10 Questions About Executive Compensation That Every Company Should Know How to Answer

  1. What are the implications of our business strategy and our approach to value creation for our executive compensation system? What behaviors are we trying to motivate? Does the system support our strategy? Does it encourage our executives to act like owners?
  2. Is the overall pay package appropriately balanced? Between fixed pay and variable pay? Between short-term-variable and long-term-variable pay? For each level of the management ranks?
  3. Do we have the right mix of payout vehicles? Are the terms of payout appropriate for the kind of behavior we are trying to motivate?
  4. Is variable pay truly conditional on performance? Do our criteria for awarding stock options or other equity vehicles include more than just industry benchmarks, an executive’s level, or years of service?
  5. Do we have the right time frames? Do they match the risk window of our strategy and our investments?
  6. Are we measuring performance relative to peers? Are we confident that we have the appropriate peer set? Do we understand the operational and financial factors that drive relative valuation multiples in our peer group?
  7. Are individual executives rewarded for performance that they can actually influence? Are performance metrics customized to the role of individual business units in our strategy? Is our compensation system insulated from the effects of industry cycles or broad stock-market trends, over which executives have no control?

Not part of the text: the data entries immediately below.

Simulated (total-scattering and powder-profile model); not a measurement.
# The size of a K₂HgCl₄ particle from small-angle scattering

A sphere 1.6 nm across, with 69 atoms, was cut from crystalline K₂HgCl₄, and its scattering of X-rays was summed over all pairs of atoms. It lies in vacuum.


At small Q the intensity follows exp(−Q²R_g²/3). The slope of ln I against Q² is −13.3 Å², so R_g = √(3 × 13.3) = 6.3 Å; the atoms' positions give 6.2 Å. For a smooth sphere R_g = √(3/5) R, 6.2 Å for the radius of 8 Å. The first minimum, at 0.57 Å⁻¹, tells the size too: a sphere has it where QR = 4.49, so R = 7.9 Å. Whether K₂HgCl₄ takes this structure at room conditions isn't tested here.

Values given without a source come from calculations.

  8. Do our performance metrics reward value creation rather than just earnings? Do they take into account how effectively executives are using the capital provided them?
  9. Is there a genuine tradeoff between risk and reward? To what degree is executives’ compensation at risk? Does the system have both an upside and a downside?
  10. Is the system transparent? Is it simple enough for employees to understand? Do our investors understand our approach to compensation? And is that approach aligned with their expectations and priorities?